CCEER-99-3: Seismic Response of Bridge Pier Walls in the Weak Direction

Abstract

The research presented in this report consisted of an experimental and an analytical study. The objective of the experimental study was to evaluate the out-of-plane seismic behavior of representative bridge pier walls that exist in the US. The analytical study had two objectives, the first was to develop and calibrate an analytical model to determine the seismic response of bridge pier walls, while the second was to develop an approach that relates the displacement ductility capacity to the amount of confinement steel.

A comprehensive bridge pier wall survey was conducted to collect information about existing typical pier walls in the US. The data were well distributed geographically and states with full range of seismicity were represented. A statistical analysis was performed on the collected data to select test parameters and specimens. Seven specimens were designed, built, and tested in the experimental study under slow cyclic loads. The failure mode of the wall specimens was either compression failure of the concrete or fracture of the vertical reinforcing bars due to low-cycle fatigue.

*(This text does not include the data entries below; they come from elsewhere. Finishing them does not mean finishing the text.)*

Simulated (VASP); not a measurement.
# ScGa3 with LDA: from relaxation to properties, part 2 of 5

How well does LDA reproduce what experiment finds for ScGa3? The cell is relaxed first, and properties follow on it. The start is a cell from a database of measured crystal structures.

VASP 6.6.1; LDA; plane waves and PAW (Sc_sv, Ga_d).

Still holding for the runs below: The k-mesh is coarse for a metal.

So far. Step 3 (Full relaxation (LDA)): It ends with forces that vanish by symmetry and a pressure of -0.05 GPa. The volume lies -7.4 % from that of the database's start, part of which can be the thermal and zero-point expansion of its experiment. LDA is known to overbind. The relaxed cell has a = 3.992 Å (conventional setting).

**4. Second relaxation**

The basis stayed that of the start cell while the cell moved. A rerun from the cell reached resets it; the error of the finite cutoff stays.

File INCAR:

An analytical model was developed and calibrated. A computer program called "PIER" was written to implement the analytical model. Good agreement was found when comparing the calculated and measured responses of the pier wall specimens tested in the course of this study and at the University of California at Irvine (UC-Irvine). A parametric study was conducted to extend the seismic response study to bridge pier wall cases that were not tested experimentally using the computer program "PIER". The parameters were the ratio of the wall height to thickness, the vertical steel ratio, the confinement steel ratio, and the axial load index. Pier wall cases that need retrofit were identified based on the expected seismic response.

A new practical approach to relate the confinement reinforcement in the plastic hinge zones of bridge pier walls to the displacement ductility capacity was developed based on the results of the parametric study. The proposed approach is recommended for design because, unlike other available models that are based on testes of columns, the proposed model is calibrated against wall data.

The displacement ductility capacity of six typical pier walls that contained confinement steel designed using the available code provisions was calculated using the proposed approach. A comparison of the resulting ductilities was made to identify design provisions that lead to best level of performance. The displacement ductility capacity of pier walls 29 and 30 in Moribe Viaduct that was severely damaged during the 1995 Hanshin Awaji Earthquake, Japan, was calculated. The damage and the poor seismic performance of these walls, indicated that the actual ductility capacity was lower than those calculated. The likely reason for the poor seismic performance of the walls was discussed.